Nepomuk is a text font inspired by the type commonly found in music plate engraving from the late 19th to the mid 20th-century.
Based on characters designed by Florian Kretlow, the family has been expanded by Ben Byram-Wigfield. Bold and Bold Italic weights have been created; kerning and tracking has been improved, and a greater range of characters added. Glyphs have been revised throughout. Additions includes more diacritics and non-Roman characters (for all your Czech and Icelandic composers), and punctuation, including non-breaking hyphens. There are also extra characters of use in music, such as Unicode music accidentals, and versicle and response symbols.
The text is deliberately ‘quite tight’, so that it can be used for lyrics without overly distorting note spacing; users may want to apply letter spacing (tracking) for titling and other page furniture.
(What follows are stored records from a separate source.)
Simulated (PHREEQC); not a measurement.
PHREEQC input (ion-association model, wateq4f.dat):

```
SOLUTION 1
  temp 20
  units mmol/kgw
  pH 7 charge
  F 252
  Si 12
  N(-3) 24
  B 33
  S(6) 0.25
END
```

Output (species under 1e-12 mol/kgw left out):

The accidentals can be accessed using the ligatures $b, $n, and $s, or directly using their Unicode values U+266D – U+266F.
Chase White –
If you want traditional look to your Classical scores, this is the only text font that will do. It is my default text font in Dorico.
Slaven Špoljarić (verified owner) –
An excellent and classy font for a professional looking score. I am using it in all my scores now. Admittedly, I liked v.2.07 a little better with a slightly more slender and sharper look on bold type.
Vincenzo Di Sieno (verified owner) –
Very nice font thanks I will definitely use it for my next works.
Michael Philcox (verified owner) –
I installed the Nepomuk text font yesterday and tried it on a turn of the 20th century opera score which suddenly looked like it could have come from a commercial publisher of the period. I am very pleased with and even excited by the new font.
Mike Philcox (verified owner) –
I installed the Nepomuk font yesterday and tried it out on turn of the 20th century opera scores. Nepomuk adds a very period look that closely resembles commercial notation of the period. I am very pleased with and even excited by the results.
Emil Yordanov –
Very well! Is it possible to add Cyrillic glyphs also?
Paolo Tramannoni (verified owner) –
A fine font, with an unmistakeable look, perfectly matched with music fonts intended to simulate the end of 19th-beginning of 20th century music typography. Very rich, and perfectly designed.
c.christodoulou@outlook.com (verified owner) –
Unmistakably elegant, matches well with sans-serif fonts and most important it’s legible!